“Words are the wings both intellect and imagination fly on.”
Ursula K. Le Guin, Words Are My Matter: Writings About Life and Books, 2000-2016, with a Journal of a Writer’s Week
I think about words a lot. Words are the atomic unit of writing. I obsess about how to cram an experience, capture the essence of something, get to the elemental idea of a thought, into as few words as possible [1]. Or better, one perfect word, e.g., laconic.

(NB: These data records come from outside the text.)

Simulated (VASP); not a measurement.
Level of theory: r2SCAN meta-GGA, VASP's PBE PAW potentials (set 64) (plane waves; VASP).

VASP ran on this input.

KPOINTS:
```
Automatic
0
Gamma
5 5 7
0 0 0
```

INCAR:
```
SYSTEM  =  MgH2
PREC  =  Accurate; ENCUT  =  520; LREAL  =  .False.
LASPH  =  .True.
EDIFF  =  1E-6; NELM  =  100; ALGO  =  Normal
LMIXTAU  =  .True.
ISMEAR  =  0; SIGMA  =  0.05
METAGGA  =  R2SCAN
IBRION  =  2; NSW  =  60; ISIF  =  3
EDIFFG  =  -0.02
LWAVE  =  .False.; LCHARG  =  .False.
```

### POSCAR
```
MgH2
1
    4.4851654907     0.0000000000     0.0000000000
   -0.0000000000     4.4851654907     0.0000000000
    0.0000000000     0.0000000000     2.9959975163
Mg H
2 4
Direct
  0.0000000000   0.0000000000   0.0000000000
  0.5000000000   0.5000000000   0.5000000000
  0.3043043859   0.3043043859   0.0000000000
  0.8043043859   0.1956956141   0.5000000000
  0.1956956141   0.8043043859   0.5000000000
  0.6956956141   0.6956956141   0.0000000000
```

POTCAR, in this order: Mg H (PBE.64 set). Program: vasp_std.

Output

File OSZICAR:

This week I stumbled upon [2] a wonderful art project, Leaning Out of Windows, a multi-year collaboration between artists at Emily Carr and physicists at the University of British Columbia “to open new pathways for the possibility of a much richer understanding of the human experience than can be attained separately”. I was fascinated to see the words, shared by both disciplines, in a photo of a concept map (one of several products of the art project), created by Ingrid Koenig, mirror the messiness of the creation/discovery/exploratory process.
In her latest book, Essays One, Lydia Davis counsels attentiveness to abstract words, often they disguise a real thing, such as “a herd, a seed, a rodent, a goat”. “Know what that concrete thing is.” This is interesting, from a writing perspective for a number of obvious reasons…but also, if I were to review my own writing—notorious for tracts of conceptual thoughts and reflections, and rife with abstract words—I might discover some underlying feeling, my soul speaking through some imaginative space of authenticity that I need to divine [3].
Winston Churchill’s essay, The Scaffolding of Rhetoric, lists “the continual employment of the best possible word” as the most important “element in the technique of rhetoric”. [A word] “must in each case absolutely express the full meaning of the speaker. It will leave no room for alternatives.” In this way, poets are masters of language.
But it’s daunting, isn’t it, to find the right word? The best I can hope for is recognition, in my own writing, for when a word is imperfect. That my brain catches the signal there’s more to be unearthed, more digging to be done. Refinement needed. The ripple of a misplaced word in the still waters of a sentence has the potential to wash out the larger piece. I take heart with this quote from Philip Pullman, in Daemon Voices: On Stories and Storytelling “If you want to write something perfect, go for a haiku.” And this one too: “But you just try to do better next time.”

[1] inner critic notes: well, you failed with that loquacious sentence, didn’t you?!
[2] I read about it. The show is on in Vancouver later this month for those of you lucky enough to be close to that city. I will have to settle with reading about it and looking at the few pictures of the exhibition posted on the web.
[3] might be a good exercise to try …exorcise to try?